The advent of more powerful engines, steel hulled ships, airplanes, and radios considerably enhanced the whalers' ability to hunt successfully in Antarctica. At the same time, these technological improvements greatly advanced the cause and execution of Antarctic exploration. The radio was particularly important; for the first time, Antarctic explorers were not completely isolated from the rest of the world.

One of the first to use the new aeronautical technology was Sir Hubert Wilkins. In an expedition supported by publisher Randolph Hearst and the American Geographical Society, Wilkins made the first Antarctic flight on November 16, 1928. On December 20, from a base at Deception Island, Wilkins flew over Graham Land and became the first Antarctic explorer to discover new land by air. He was also the first to use aerial photography for mapping.

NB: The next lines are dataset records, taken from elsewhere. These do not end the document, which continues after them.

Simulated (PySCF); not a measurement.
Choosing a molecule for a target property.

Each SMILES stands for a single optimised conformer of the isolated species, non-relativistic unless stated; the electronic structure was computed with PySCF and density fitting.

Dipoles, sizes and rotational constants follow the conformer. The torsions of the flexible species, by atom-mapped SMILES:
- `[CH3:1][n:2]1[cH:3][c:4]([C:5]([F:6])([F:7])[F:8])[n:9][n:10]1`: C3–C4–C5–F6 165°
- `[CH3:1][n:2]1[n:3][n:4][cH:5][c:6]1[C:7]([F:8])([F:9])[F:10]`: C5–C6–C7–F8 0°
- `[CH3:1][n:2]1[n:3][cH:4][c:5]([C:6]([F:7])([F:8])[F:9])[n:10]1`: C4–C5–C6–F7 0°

Richard Byrd's first Antarctic expedition reached the Ross Ice Shelf on December 25, 1928. He had with him three airplanes, 95 dogs, and over 50 men. His goal was to fly over the south pole. After establishing his Little America camp at the Bay of Whales, Byrd made his first flight on January 15, 1929. On a flight two weeks later, he discovered the Rockefeller Mountains. Several other reconnaissance flights were made, then the planes were stored and the men settled in for the winter.

The next austral summer, on November 28, 1929, Byrd and three others took off in their Ford Tri-motor and headed south. After a harrowing climb over the Transantarctic Mountains, Byrd and his crew became the first to fly over the south pole, at 1:14 in the morning on November 29, 1929.

At the same time, Douglas Mawson was back in the Antarctic, leading the British-Australian-New Zealand Antarctic Research Expedition (BANZARE). Their goal was to conduct air explorations of the Mac-Robertson, Princess Elizabeth, Wilhelm II, Queen Mary, Wilkes, Adlie, George V, and Oates Land Coasts. On January 14, 1930, Mawson crossed paths with Captain Hjalmar Riiser-Larsen, who was surveying the coast and waters of Dronning Maud Land. The Norwegian expedition had been organized by whaler and ship owner Lars Christensen, who had directed Riiser-Larsen to circumnavigate the continent, make surveys (some by air), and take scientific samples. The two men mutually agreed to limit their respective explorations to either side of the 45th eastern meridian. (Informal as it was, this was the first international Antarctic territorial agreement.)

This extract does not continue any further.